There are currently (July 2016) eleven official United States Navy Bands where Sailors who have been promoted to Bandmaster may serve as either Bandmasters or Directors. But like all things in life, that number is subject to change.
In September, 2012, the Navy Band Mid-South dedicated its new headquarters building at Naval Support Activity Mid-South, which had been constructed to help them better coordinate functions related to performing missions in its 12-state area of operations. The HQ was named the Adams Building in honor of Chief Musician Alton Augustus Adams, a native of the Danish West Indies (now known as the U.S. Virgin Islands) who was inducted into the Navy—along with his entire band—by a presidential order of Woodrow Wilson.
Besides becoming one of the first African-Americans to be officially appointed as musicians in the United States Navy, the appointment also made Adams one of the Navy’s first Chief Petty Officers, as well as the first African-American Bandmaster in the Navy. Personally selecting and training his musicians, Adams maintained high standards for his musical ensemble, and was chosen by the Navy for a tour of the east coast of the United States to promote the arts as a grand leveler against the social injustices of the time. During World War II, Adams served at Guantanamo Bay in Cuba. Adams passed away at the age of 97 in 1987.

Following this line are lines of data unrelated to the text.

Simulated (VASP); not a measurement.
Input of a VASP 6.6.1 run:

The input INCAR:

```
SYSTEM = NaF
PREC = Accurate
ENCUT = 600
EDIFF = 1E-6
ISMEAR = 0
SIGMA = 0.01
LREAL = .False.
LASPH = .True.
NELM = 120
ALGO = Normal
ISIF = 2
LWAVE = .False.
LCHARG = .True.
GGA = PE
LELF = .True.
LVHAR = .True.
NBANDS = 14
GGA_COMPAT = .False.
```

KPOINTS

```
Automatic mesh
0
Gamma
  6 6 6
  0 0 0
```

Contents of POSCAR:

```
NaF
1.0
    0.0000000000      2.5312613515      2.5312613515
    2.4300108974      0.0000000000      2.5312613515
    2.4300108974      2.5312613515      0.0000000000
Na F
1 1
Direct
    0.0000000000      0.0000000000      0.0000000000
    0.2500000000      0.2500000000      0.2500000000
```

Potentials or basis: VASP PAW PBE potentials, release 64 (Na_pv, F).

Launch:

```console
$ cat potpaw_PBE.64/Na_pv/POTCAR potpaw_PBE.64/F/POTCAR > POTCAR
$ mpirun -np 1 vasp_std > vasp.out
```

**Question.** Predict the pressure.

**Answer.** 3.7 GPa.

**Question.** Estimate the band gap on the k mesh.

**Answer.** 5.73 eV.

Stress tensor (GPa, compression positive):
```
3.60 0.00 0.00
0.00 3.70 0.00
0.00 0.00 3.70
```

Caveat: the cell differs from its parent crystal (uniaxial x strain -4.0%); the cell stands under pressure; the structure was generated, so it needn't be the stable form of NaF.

What Navy Band Mid-South didn’t realize was that it would have very little time to make the most of its new musical home Just two years later, both it and Navy Band New Orleans were disbanded because of Navy budget cuts. The 122 musicians in the two regional bands were transferred to billets with more sea-intensive duties, with some moving to the remaining nine fleet bands. And while there hasn't been a route for Sailors to become Chief Warrant Officer (CWO) Bandmasters for many years, there are now several less positions open for those Sailors who have taken the current Limited Duty Office (LDO) Bandmaster career path.